The Wolf of Wall Street, American Hustle, Fruitvale Station, 12 Years a Slave, Dallas Buyers Club, Captain Phillips, A Hijacking, Ernest & Celestine, The Unspeakable Act, Night Moves, Neighboring Sounds
One of the biggest cinematic stories of the year was the controversy surrounding Martin Scorsese’s The Wolf of Wall Street. The detractors of the film bemoaned the absence of clear-cut condemnation for the financial atrocities committed by billionaire Jordan Belfort. The film, a satirical, relentless take on the excesses of Belfort’s rise to Wall Street fortune, does not explicitly denounce his lifestyle; yet, it instills a feeling of discomfort in the audience by thrusting them into Jordan's never-ending cycle of moral, ethical and financial deviance. That the film remains mostly true to the real life story is rather more disturbing than what approach Scorsese takes to this story. That Belfort is roaming the streets free – having spent less than a mere two years in prison – is infinitely more unforgivable than Terrence Winter’s crime of removing didacticism from his screenplay. Nevertheless, the real world tension between institutional crime and punishment, or lack thereof, is at the heart of the debate. That any film would have ability to start such a conversation is worth applauding.
Thanks to the awards-centric mentality that shapes much of the cinematic dialogue near the end of the year, comparisons between The Wolf of Wall Street and David O. Russell’s American Hustle were nearly inescapable. Russell’s film takes inspiration from Scorsese crime (and punishment) classic, Goodfellas, but the ensemble acting and cinematic influences aren’t the only connecting elements between the two films. Though Russell and his team take artistic liberty with the ABSCAM scandal, theirs is effectively also a tale of criminals that enter the system, play with its rules from within, and exit unscathed. The crucial difference between the two films is that in the latter, the system doesn’t applaud or protect the criminals; it simply can’t overcome their shrewdness. The criminals may resume their lives in the end, but not before dragging the corrupt establishment down.
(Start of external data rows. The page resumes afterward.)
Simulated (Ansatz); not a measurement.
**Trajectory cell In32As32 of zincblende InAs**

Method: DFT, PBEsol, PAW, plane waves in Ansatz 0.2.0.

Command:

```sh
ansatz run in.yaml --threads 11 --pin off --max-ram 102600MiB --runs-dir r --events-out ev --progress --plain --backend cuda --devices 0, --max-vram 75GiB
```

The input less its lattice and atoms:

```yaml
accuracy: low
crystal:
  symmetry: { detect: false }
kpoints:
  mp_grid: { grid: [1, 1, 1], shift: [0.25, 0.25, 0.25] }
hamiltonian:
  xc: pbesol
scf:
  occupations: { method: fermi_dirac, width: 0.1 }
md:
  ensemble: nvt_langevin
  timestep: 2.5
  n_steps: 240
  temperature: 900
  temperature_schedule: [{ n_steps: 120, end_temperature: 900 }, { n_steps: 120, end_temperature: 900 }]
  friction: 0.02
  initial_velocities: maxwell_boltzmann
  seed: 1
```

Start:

If the institution protects the wealthy criminals in The Wolf of Wall Street and dances to their tune in American Hustle, its role in Ryan Coogler’s Fruitvale Station is rather more alarming, for not only is it a policeman - a public service agent - who commits the crime here, but also that the harrowing true story of Oscar Grant’s murder is so recent and yet, already forgotten. When Michael B. Jordan utters the gut-wrenching “You shot me! I got a daughter” line, it isn’t just the emotional punch of seeing a young father vanish that brings us to tears, but the knowledge that even in the second decade of the 20th century, America’s treatment of the lower rungs of its society, and particularly Black and Hispanic communities, stands at such sharp contrast to the privileges of the rich. Fruitvale Station is a reminder that crimes such as Grant’s death are sadly a more common occurrence that we would like to believe and that the punishment rarely ever arrives.
Whereas Coogler tackles issues of race and a problematic judicial system in modern America, British filmmaker Steve McQueen looks further back at the history of racial inequality in 12 Years a Slave. To deem slavery a crime that went unpunished for far too long is to grossly understate one of the biggest institutionalized crimes against humanity. McQueen doesn’t compromise in showing us the everyday horrors that millions of men and women faced; he turns his unflinching gaze on the sight of a woman’s brutal flogging or a man left to struggle millimetres away from death on muddy grounds. The offenders never faced reprimand for the despicable abuse they inflicted on their victims, so punishment is unavoidably absent from McQueen’s film. But on the grander scheme of things, the film is a brutally frank lesson in the dark history that has woven racism into the fabric of American culture.